The 43-year-old academic and broadcaster was recently confirmed as director of the University of Oxford China Centre and will take up the post next year.
The center, which will be home to all the university's China expertise, is to be located in a 21.3 million pounds ($34.2 million; 26.4 million euros) new building, part funded by Hong Kong entrepreneur Dickson Poon that is set to open in the summer of 2014.
"Oxford has the largest single grouping of people working on China anywhere in Europe and one of three or four anywhere in the Western world," he says.
"We would like to think of ourselves at the very top along with Harvard (University) and (University of California at) Berkeley but until now that hasn't been perceived. We are hoping the new building will crystalize that fact."
Mitter, regarded as one of the foremost new generation of Sinologists in the West, was speaking in his current narrow office with high walls lined with books at Walton Street in Oxford with the rain pouring down onto the skylight window.
The night before he had been wearing his other hat as one of the UK's leading radio arts broadcasters, presenting BBC Radio 3's Night Waves program, which he has done for the past five years.
"It has given me the chance to stay broad, as it were, not just focused on one academic subject but looking at a variety of things, everything from new exhibitions at museums to perhaps ideas in science which I wouldn't necessarily come across."
He has also recently presented a documentary on BBC Radio 4 called China's New Iron Ricebowl that looked at the Chinese government's efforts in housing, education and pensions policies.
"In the documentary, I tried to deal with some of the pressing problems facing China such as pensions, particularly the demographic problem that as a result of the family planning policy will mean 25 percent of the population will be over 65 by the middle of the century - and also the troubles with healthcare which is currently not well distributed in China."

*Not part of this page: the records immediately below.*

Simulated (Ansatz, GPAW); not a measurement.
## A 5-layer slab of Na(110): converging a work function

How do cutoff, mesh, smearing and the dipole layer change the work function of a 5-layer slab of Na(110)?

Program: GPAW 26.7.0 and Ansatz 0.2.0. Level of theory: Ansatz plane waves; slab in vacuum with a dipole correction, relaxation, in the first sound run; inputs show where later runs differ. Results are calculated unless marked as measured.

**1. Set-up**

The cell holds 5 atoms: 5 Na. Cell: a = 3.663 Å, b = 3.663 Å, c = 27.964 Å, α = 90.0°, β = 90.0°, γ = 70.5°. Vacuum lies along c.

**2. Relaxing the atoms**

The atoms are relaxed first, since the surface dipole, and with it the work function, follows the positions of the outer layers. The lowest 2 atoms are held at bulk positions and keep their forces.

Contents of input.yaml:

At Oxford, where there are now 700 Chinese students, one of his aims will be to secure more funding for the new building, for which a further 6.8 million pounds is needed.
Chinese billionaires with money to spare could have the library named after them and for smaller sums perhaps lecture theaters and seminar rooms.
"We want the building to play a part in establishing further our own links with China and also be a hub for trying to educate the UK wider public about China. This is separate from our own central task of developing our own scholarship about China whether it be ancient bamboo documents or the most up-to-date social science," he says.
Mitter is the son of academic parents originally from West Bengal who came to the UK in the early 1960s. His father taught art history at Sussex University and his mother economics at Brighton University. Both are now retired.
He says his decision to study Chinese at Cambridge was a "random" decision and a "stroke of luck".
"I can't claim any blinding moment of realization. When I began to think about studying Chinese in the late 1980s, it was Japan that was rising and not China.
"I wish I could say I did it with a particular vision and decided to get in early but that wasn't the case."
He went on to a PhD at Cambridge with a year also as a Kennedy scholar at Harvard. He made his first visit to China in the late 1980s and now goes around twice a year.
"One of the great joys of being an academic actively engaged in the China field is that it is becoming commonplace and even mandatory to interact with Chinese colleagues so when I have invitations to go I take them up."
Mitter is about to publish another next year - China's War With Japan, 1937-45: The Struggle for Survival - building on the specific interest of his PhD which will deal with China's role in World War II largely glossed over in the West. "What I wanted to do is to tell the last great unknown story of World War II, at least unknown from the Western point of view and for a long time not that well known in China too."
Mitter admits China is often seen as a piggy in the middle with Japan wanting to pass through it to Burma and ultimately British India and it is often forgotten 15 million Chinese were killed and up to 100 million were made refugees.
"I take issue with the sense China was important only because it was on the way to somewhere else. The Japanese were desperate to colonize and take over China because they had reached an ideological point where they believed they were the new Asian power and that in their own minds they were going to liberate the rest of Asia."
Mitter also looks at whether Japan could be seen as uniquely evil because of its atrocities, including the 1937 Nanking Massacre. "There is no doubt the Japanese army committed a huge number of horrific war crimes. It was very clear at least in the initial phase the occupation by Japan was very brutal."
"Countries do terrible things in war time. If you want to see real evil, look at the Russo-German war that was probably one of the most savage fronts of World War II. Whatever one says about the Japanese empire it wasn't genocidal like the Nazis. It wasn't seeking to exterminate a large group of people."
Mitter says China is no longer an obscure subject area and there is a growing awareness in the West about the world's second-largest economy.
"The consciousness about China has only in recent years started to become high. Not all this attention is saying that everything in the garden is rosy and that is something that is important for China to come to terms with. As it becomes more global its friends are not always those who say sweet nothings to it."
Mitter says one of the things that has changed since he began studying Chinese more than 20 years ago is the exponential growth in the body of knowledge about China. It is something he wants to build upon at Oxford when he takes up his new role. "The amount of scholarship and literature out there on China used to be quite limited. It is now on a different order of magnitude," he says. "There are also few places that can rival the number of China scholars we have in one place as here."